To Glasgow, eventually
Aug. 15th, 2006 02:44 pm![[personal profile]](https://www.dreamwidth.org/img/silk/identity/user.png)
I'm in Edinburgh, having fun about half the time, and let's see what I can do by way of highlights for my first week or so in Scotland.
The flight up from Luton to Glasgow was quite thoroughly attended by misfortune - an evacuation at St Pancras just before I got there (and, admittedly, some of my own mis-timing) meant I was one of the last people to check-in for the flight. Which would've been OK if they'd not been misinformed about the size of the plane. 156 seats, 149 seats... you can see how they'd get confused, I suppose. Except that I was one of the last 7, and consequently got offered a choice of waiting for the next-but-one Glasgow flight (late), or diverting to Edinburgh and taking the train. I decided the latter'd be quicker, despite the extra step, and I'd far rather wait while travelling than wait sitting around the departure lounge for hours on end. Turned out that I still had to do a fair bit of waiting around, because the flight I'd been diverted to was delayed three-quarters of an hour.
For some reason, I always set off airport metal detectors; I suspect it's my belt buckles that do it. The patting-down is really quite incompetent, too. Speaking of incompetence, Easyjet assured me that my baggage (which I'd already checked in) had just made its merry way to Glasgow, so I heaved a mental sigh, thanked my luckyish stars I'd packed overnight things in my shoulder bag, and decided to pick it up in the morning. (Of course, it hadn't arrived at Glasgow. Hadn't arrived anywhere, as far as they could tell. Sorry, mate, and if it's still missing in 35 days' time you can make a claim on it.)
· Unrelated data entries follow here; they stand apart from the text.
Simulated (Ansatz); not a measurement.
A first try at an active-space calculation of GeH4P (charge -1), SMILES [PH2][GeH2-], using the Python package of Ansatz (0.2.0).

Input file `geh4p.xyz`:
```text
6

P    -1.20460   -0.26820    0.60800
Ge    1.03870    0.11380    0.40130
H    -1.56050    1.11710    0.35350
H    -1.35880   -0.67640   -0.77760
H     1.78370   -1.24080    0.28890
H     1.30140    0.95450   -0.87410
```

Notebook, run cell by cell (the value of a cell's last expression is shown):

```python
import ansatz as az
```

It arrived on Thursday morning, in the end, about ten minutes before we were due to leave, so at least
icedsilk got the (slightly battered, but probably still edible) Green & Black's chocolate I'd packed for her eventually.
I spent Wednesday afternoon wandering around the Kelvingrove Gallery. I've taken some pictures of things I particularly liked, and will edit in links once I've uploaded them, but most are sculptures of people. There's also a couple I took because I want to work from them design-wise, like the Glasgow Boys' perennial motif of a woman surrounded by very stylised
rose blossoms, though the Talwin Morris carving I photographed turned out too dark to see properly. I've some issues - or, properly, Issues - with the gallery's labelling policies, but they have a really gorgeous collection. Even if there are far too many dead things there for my taste. It may not have been me that shot and mounted them, but forgive me if I still don't have much confidence in their ability to tell the difference between a bleeding-heart art connoisseur and a bewhiskered Victorian natural scientist. After all, not only are they dead, but they have shiny marbles for eyes as well.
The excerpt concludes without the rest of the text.